Blurb

Thoughts, lessons, and theology from an eclectic witch from a varied background.

Thursday, January 3, 2019

On the 10th day of Nativity my true love gave to me...

A cold.

Pretty much the entirety of Nativity this year has been quiet and not terribly festive. The kids have been sick. Beloved has been sick. And now I have a cold. On the other hand, everyone loved their gifts that I gave them and the kids still had a good time despite having the flu last week. Beloved is fully recovered from it and back at work. I am optimistic that by the time Distaff day rolls around next week, I'll be over this cold.

I made plans to rest for Nativity. Take some time off and relax. It turned into the sort of rest you get when the four of swords pops up in your tarot reading instead of the rest that comes when you get the ten of cups. It makes me curious if this is an omen of how the coming year is going to fare. I make plans and those plans come to fruition but not in the way I anticipated.

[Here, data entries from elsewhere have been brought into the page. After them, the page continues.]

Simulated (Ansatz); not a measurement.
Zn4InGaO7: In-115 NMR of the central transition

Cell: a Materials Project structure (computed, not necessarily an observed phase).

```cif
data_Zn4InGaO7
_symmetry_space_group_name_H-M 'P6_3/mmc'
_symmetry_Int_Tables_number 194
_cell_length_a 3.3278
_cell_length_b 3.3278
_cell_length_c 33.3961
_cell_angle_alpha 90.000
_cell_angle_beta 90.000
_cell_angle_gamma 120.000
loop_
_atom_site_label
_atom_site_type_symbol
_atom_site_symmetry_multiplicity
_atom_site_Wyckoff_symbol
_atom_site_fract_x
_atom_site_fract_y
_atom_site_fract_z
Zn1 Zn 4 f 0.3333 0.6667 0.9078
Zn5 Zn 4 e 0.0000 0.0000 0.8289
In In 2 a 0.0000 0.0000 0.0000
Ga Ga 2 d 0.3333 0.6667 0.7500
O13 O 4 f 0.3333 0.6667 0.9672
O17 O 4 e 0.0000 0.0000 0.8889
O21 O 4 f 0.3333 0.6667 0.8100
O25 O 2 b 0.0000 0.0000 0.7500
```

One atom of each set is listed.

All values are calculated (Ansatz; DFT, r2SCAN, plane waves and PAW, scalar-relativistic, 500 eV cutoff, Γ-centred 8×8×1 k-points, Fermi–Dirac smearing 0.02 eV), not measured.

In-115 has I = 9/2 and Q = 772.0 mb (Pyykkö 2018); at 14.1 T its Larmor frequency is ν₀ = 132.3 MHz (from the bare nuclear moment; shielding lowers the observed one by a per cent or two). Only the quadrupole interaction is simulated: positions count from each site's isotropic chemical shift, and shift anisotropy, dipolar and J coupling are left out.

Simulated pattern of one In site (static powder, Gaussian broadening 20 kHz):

Also, I have learned something about myself. I have no idea how to relax. I've been half stir crazy because I'm not knitting or making something. I put away all of my project books. I am only doing little tiny things like washcloths that I can finish in a day because they lower my stress levels. I finished all of my unfinished projects from last year right before Nativity. So I have nothing to finish. It's driving me bonkers. I'm making myself wait until Distaff day to start spinning again or to start planning out birthday and Yule presents.